By Vivian WINEMAN, President of the Board of Deputies for British Jews.

vivian
Vivian Wineman

As the world mourns Nelson Mandela, it is appropriate to add a perspective from the Board. We are proud to have hosted many leaders and statesmen, but receiving Mandela in April 2000 was one of our finest hours.

The dinner chair responsible was Flo Kaufmann. With Mandela, we were given a mere 17 days’ notice of his visit to London and his desire through the Board to address the Jewish world in general and British Jewry in particular.

The dinner, sponsored by Investec and attended also by Sweden’s then-prime minister Goran Persson, was not used by the Board as a fund raiser. The political significance was crucial.

I recall Mandela’s speech very well. His message was friendly but firm. He was a supporter and friend of Israel. As a victim of apartheid, he had no truck with calling Israel an apartheid state.

He called on the Palestinians and the other people of the region to recognise Israel and the Jewish nation’s right to statehood and to embrace us in friendship.

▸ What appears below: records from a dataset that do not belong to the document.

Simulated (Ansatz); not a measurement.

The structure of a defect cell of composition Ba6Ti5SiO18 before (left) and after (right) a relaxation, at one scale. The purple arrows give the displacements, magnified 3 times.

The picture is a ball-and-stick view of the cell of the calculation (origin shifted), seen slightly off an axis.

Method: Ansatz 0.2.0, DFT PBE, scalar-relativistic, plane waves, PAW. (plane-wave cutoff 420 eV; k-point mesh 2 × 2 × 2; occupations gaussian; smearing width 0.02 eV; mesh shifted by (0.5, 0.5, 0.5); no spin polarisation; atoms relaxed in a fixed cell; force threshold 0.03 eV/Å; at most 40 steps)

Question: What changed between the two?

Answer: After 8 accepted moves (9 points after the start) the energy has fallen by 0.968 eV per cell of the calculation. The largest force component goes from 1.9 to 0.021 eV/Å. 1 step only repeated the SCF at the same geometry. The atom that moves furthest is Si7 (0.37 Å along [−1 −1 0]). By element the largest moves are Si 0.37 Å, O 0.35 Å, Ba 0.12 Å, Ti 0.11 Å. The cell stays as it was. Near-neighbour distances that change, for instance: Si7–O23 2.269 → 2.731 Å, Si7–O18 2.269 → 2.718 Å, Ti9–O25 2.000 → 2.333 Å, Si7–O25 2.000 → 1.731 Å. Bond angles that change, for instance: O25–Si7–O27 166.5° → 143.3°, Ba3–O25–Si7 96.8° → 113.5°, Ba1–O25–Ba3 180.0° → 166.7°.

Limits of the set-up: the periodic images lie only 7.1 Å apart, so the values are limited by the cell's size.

On the other hand, he was a supporter of the two-state solution and a clear and forceful advocate of territorial concessions. If his attitude to Israel was friendly, his feelings for Jewish people generally were quite effusive.

He recalled how his first job was working for a Jewish firm and admired the way we look after our own community but were also sympathetic to the concerns of non-Jews in general and the struggle of black South Africans in particular.

He reminded us of the need to continue to do this. Mandela was genuinely a critical friend. His exhortation to us to look outwards, while maintaining our support of our own institutions, is what the Board has tried energetically to do in the past few years and hopefully will continue to do.

It is a message we should all take to heart.